February 16, 2018

NAB’s World on two pages: February 2018

The calm in financial markets for much of 2017 and into early 2018 recently came to an abrupt end with a surge in market volatility and big falls in share prices.

The Bigger Picture – A Global and Australian Economic Perspective – February 2018

Global: Recent shifts in financial market pricing reflect the move toward solid global growth, positive data surprises, upward revisions to forecasts and the balance of risks shifting from deflation and slow growth to higher growth and inflation. Low interest rates and very low jobless rates have been a rare combination in the last 40 years – normally rates would be higher in the current environment with the lowest jobless rates in the big advanced economies since the 1970s. The outlook is for ongoing global growth driving modest rises in wage and price inflation as well as higher interest rates.
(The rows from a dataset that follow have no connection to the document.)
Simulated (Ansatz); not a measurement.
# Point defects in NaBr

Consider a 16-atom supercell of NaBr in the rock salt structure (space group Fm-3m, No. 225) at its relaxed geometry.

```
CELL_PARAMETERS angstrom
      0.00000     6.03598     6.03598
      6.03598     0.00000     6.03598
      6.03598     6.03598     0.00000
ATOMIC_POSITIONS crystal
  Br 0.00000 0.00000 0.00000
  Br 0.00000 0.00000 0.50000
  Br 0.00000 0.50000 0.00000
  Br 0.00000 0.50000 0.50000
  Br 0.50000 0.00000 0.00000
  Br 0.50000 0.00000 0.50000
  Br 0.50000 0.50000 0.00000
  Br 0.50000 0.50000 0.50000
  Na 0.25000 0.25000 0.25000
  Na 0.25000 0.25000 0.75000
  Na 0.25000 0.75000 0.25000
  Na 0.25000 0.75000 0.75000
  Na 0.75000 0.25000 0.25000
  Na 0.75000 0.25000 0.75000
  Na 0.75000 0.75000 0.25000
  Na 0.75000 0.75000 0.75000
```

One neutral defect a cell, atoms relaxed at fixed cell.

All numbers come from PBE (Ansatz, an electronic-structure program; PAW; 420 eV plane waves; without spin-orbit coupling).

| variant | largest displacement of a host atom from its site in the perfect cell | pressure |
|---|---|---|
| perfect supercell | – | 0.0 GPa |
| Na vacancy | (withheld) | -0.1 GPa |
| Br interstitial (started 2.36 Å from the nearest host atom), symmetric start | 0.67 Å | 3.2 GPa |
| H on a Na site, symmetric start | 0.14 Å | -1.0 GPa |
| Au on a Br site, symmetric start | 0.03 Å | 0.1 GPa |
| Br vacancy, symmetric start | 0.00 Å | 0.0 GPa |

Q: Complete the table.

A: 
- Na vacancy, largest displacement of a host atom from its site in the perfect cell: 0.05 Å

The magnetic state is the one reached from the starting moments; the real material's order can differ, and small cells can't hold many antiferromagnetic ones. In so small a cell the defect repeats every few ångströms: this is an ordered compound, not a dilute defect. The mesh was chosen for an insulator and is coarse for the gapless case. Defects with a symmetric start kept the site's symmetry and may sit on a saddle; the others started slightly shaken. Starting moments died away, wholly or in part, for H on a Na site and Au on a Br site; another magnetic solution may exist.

Australia: We are gradually becoming more confident that infrastructure spending and non-mining business investment should help the Australian economy navigate the challenges of peaking LNG exports and dwelling construction. We are forecasting economic growth of 2.9% in 2018 and 2.8% in 2019 in annual average terms, suggesting an economy which manages to grow slightly above potential. Tepid consumer spending amidst low and only gradually rising wages growth however tempers the outlook, and is a key uncertainty for monetary policy. If unemployment continues to drift lower and wages gradually higher as anticipated, we believe the RBA will have enough confidence that inflation will eventually pick up towards the bottom of the band. Acting in anticipation of this would be appropriate and we forecast two 25bp rate hikes in August and November, although we acknowledge the risks are that these hikes could be delayed.